Indeed Moby/Patrick is a gentleman of the finest order and we've shaken hands and shared a cold beverage a time or two for sure. I believe we must have met close to a decade back now, but hopefully he'll know that date for certain.
Geographically, he's just behind the notch in the mountain - behind the big cliff on the right - in the top photo.
The cliff is known as McIntyre Bluff, where as legend has it, one group of First Nations folks drove another group of less than welcome First Nations folks over the edge.....
It was a territorial dispute of some importance - as in the buffalo grounds on the prairies, good fishing spots meant survival here in southern BC and were hotly contested.
Before it was dammed off to control flooding further downstream in the US, the water fall at Okanagan Falls was one such place where if you and your family group held it, you would be assured of enough food for the winter. If not, well then maybe one starved.
Such was life before the white fur traders came and traded firearms to some of the locals, enabling them to hold the falls and maintain both a livelihood as well as future bargaining rights with the fur trader's descendants.
Speaking of fur traders, the fur used to move through the Interior here on horse pack trains, some of them up to 300 plus horses. As a stock man, I know your mind reels too when thinking about supplying nightly grazing for 300 tired head of pack horses - much less unloading them all. Then of course there's the morning chores of wrangling the herd and throwing 300 diamond hitches....
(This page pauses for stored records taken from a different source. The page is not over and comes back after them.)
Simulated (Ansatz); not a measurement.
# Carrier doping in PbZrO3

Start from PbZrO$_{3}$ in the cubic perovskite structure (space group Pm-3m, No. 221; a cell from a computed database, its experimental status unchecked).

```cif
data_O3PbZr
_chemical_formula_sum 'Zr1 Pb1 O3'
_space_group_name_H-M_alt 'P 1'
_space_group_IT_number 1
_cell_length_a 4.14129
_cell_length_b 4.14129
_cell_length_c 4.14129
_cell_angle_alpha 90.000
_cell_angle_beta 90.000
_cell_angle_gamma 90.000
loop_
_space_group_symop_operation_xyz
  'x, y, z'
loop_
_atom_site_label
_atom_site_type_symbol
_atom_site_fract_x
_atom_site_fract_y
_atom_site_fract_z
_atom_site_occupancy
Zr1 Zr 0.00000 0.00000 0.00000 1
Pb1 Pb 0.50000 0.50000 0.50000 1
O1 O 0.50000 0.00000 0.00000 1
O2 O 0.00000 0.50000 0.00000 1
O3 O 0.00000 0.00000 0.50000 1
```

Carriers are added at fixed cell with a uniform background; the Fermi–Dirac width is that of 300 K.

All on the road down to the Hudson's Bay Company fort at the mouth of the Columbia - Fort Vancouver I believe it would have been. https://oregonencyclopedia.org/articles/hudson_s_bay_company/#.XeR0-ZNKiUk
When the US and Britain began to settle on the 49th parallel as a dividing line, the good folks down there - mostly Scotsmen I'd think - made their way north. One of which was my buddy's grandfather, who settled up here doing some gold mining first and then going into farming/ranching.
Anyway although it's comparatively recent history, it's the history of the area Moby and I call home.
All the best to you folks as we head into winter wabigoon.